The Indian Wells Valley Water District, along with numerous local entities including the Ridgecrest Area Association of Realtors, the Ridgecrest Chamber of Commerce and the Indian Wells Valley Economic Development Corporation consider that proposed project/solution to be prohibitively expensive and believe it would likely cause economic harm as well as double the rates paid by the Indian Wells Valley Water District customers for their water.
To a greater extent, the voting board members of the Indian Wells Valley Groundwater Authority representing Kern County, the City of Ridgecrest and Inyo County were on board with the water importation concept, as was San Bernardino County to a lesser extent. The Indian Wells Valley Water District, however, was concerned that the cost of the water importation infrastructure would raise the cost of water beyond what its customers could reasonably sustain. It pressed for alternate solutions to redress the water shortage, including water use efficiency, recycling and measures to lessen evaporation, as well as purchasing water from the Los Angeles Department of Water and Power, which has already constructed a pipeline conveying water from Owens Valley to Los Angeles through the area.

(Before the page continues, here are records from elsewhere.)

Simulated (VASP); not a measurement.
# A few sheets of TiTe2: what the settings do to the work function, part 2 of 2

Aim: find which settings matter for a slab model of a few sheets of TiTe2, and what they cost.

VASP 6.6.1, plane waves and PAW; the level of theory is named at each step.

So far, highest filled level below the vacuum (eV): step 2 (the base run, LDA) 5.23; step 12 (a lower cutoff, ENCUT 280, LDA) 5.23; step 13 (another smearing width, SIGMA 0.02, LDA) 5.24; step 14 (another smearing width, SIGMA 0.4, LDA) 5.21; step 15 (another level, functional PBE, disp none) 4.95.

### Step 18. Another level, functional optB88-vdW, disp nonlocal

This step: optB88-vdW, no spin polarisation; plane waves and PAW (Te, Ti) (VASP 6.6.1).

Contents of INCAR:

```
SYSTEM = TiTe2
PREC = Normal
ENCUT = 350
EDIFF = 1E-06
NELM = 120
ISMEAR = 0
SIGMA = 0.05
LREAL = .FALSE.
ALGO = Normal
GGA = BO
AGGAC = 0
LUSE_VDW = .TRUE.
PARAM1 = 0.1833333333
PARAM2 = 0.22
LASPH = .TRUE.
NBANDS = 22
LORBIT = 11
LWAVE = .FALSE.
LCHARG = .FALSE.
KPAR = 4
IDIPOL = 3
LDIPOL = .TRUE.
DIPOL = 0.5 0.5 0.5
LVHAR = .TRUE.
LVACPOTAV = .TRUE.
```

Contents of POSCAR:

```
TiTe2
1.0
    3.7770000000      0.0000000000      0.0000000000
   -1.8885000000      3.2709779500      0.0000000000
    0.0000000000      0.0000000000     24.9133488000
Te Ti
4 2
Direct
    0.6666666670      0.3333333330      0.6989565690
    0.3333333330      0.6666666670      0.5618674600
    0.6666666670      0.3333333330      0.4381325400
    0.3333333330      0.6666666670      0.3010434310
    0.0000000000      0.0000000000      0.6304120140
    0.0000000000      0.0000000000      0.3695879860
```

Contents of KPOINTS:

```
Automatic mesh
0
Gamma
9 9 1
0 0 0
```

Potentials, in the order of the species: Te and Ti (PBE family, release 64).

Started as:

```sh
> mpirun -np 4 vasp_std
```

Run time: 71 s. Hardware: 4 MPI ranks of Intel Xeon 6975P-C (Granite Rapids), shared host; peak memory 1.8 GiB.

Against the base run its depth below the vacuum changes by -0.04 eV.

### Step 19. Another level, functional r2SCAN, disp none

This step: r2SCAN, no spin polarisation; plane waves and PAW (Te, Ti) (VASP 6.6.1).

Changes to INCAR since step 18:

In 2021, based upon its contention that the Indian Wells Valley Groundwater Authority formulated its strategy to overcome the basin overdraft without having first completed a scientifically sound survey of the extent of the overdraft and the full range of methodologies that could be applied to overcome it, the Indian Wells Valley Water District’s initiated Indian Wells Valley Water District v. All Persons Who Claim a Right to Extract Groundwater in the Indian Wells Valley Groundwater Basin in Orange County Superior Court in an effort to adjudicate water rights throughout the Indian Wells Valley basin.
That legal action took place in the context of other water use management/water conservation measures being instituted which imposed limits, hardships and expense on companies and corporations in the area involved in agricultural and industrial production and the lawsuits brought by Searles Valley Minerals, Mojave Pistachios, Sierra Shadows Ranch, John Thomas Conaway and the Nugent Family Trust.
This led to the rather remarkable circumstance in which the two major entities in the region devoted to the management of water resources found themselves working at cross purposes.
The Indian Wells Valley Groundwater Authority objected to the water district’s water rights adjudication effort, asserting that the adjudication interferes with the groundwater authority’s efforts to manage and reduce the overdraft and that the adjudication will have the effect of benefiting certain agricultural interests and Searles Valley Minerals, who they claimed were the most profligate users of water in the basin, while threatening, or at least challenging, the Naval Air Weapons Station China Lake’s federal reserved water rights.
Attitudes of the public with regard to the legitimacy of the groundwater authority’s water management/conservation/importation plan or the water district’s adjudication effort was a matter of personal perspective. To some, the water district was being obstructionist and blocking a joint powers authority from moving forward with what seemed to be a practical, if somewhat costly, solution to an intractable problem. To others, the water district was taking a time-honored approach in seeking to ensure that all parties, large and small, powerful and weak, connected and unconnected, governmental and private sector were dealt with fairly and were given no greater or lesser entitlement to the elixir of life, and simultaneously seeking to ensure that a combination of governmental agencies were not embarking on a project that was going to impose an enormous financial burden on residents, landowners and businesses.
One issue that was taken up as part of the water district’s adjudication effort was the fashion in which the groundwater authority had presumed that there was no mechanism in the law, administrative processes or the Groundwater Management Act to include the China Lake Naval Air Station in the water use limitations or subject it to financial participation in the proposed solution to the overdraft dilemma, i.e., constructing the pipeline to the California Aqueduct and they paying for the importation of water from the State Water Project to Indian Wells Valley for injection into the water table.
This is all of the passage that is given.